Friday, October 03, 2008

Fake blogs make Blog search risky

IT World reported a comparison of rival Blog search engines ("Is Google Blog Search a Techmeme killer? No way.", by Ian Lamont, October 2, 2008), so I did some ego surfing to see who said what about me. But the search resulted in so many scam blogs, it makes blog searching a risky business and not very useful.

A search for "Tom Worthington", taking out the references to my own site and other well known people of the same name (in the USA there is an attorney and a fish seller who frequently feature in news web sites), left only 122 references. Some of these were by me, others were just relays of posting from my own blog, but some were thoughtful, if not always positive, comments on my work. Some are from people I know, but most from people I don't. Even from people I know I was not aware of the postings.

One worrying aspect is that about one quarter of the postings seem to be pieces of random text copied from web pages to produce fake blogs, mostly on blogspot.com. These are then used to lure people to web sites packed with dubious advertising, re-directions and pop ups. One which seems popular with scams is Jim Byrne's summary of the web discrimination case "Bruce Maguire versus Sydney Organising Committee for the Olympic Games (SOCOG)", in which I get a mention. It is not clear why this would be used to promote sex web sites, but perhaps the document is very popular and so useful to attract web traffic.

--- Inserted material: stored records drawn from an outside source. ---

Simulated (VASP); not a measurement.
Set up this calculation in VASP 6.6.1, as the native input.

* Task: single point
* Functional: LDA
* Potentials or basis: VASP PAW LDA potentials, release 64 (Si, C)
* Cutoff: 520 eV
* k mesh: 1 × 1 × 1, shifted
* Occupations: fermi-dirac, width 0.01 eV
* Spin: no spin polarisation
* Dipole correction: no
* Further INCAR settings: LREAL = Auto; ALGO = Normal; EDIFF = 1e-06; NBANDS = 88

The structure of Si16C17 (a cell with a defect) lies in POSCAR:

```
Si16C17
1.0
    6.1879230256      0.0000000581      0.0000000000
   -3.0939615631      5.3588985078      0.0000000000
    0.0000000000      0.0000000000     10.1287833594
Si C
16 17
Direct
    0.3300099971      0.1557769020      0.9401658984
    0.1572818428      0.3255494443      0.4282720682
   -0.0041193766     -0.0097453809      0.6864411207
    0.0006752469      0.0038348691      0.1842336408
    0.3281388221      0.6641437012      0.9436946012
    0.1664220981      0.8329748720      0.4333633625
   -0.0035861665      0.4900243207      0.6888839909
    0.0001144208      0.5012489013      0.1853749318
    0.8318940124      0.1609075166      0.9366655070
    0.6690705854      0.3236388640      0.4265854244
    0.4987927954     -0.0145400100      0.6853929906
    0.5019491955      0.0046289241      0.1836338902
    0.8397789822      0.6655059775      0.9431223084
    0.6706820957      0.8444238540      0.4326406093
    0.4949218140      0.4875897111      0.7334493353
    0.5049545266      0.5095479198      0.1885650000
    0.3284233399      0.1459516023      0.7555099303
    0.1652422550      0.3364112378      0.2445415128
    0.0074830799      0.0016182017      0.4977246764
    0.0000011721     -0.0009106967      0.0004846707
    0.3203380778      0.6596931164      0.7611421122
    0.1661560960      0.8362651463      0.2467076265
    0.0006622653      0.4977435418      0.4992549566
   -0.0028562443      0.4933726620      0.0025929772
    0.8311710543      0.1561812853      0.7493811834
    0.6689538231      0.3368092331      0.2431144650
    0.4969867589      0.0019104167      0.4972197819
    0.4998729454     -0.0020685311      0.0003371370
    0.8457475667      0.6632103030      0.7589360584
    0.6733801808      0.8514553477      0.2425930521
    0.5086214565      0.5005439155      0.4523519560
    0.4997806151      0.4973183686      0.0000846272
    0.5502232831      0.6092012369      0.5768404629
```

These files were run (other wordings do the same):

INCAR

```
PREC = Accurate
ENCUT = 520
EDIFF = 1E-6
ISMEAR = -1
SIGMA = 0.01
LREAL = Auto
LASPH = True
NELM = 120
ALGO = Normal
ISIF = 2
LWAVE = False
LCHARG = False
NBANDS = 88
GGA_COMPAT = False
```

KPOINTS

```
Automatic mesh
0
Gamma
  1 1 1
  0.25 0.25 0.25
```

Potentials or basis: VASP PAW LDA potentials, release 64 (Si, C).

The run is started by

The blog search engine designers need to improve their algorithms so reduce the risk of recommending fake blogs. The problem does not seem to occur with normal web searchers, so a solution should not be too difficult. The blog hosting sites, particularly blogspot.com, need to put in tests for such sites. This a serious problem which makes it so likely to end up at a dubious web site that it is not worth using a blog search at all, until it is fixed.

1 comment:

James Dellow said...

I've noticed the same problem with my own content being scrapped into dubious "honeypot" sites that lure in readers in order to the get the online ad impressions, but I think in those cases the online ad mechanisms are as much to blame as the search.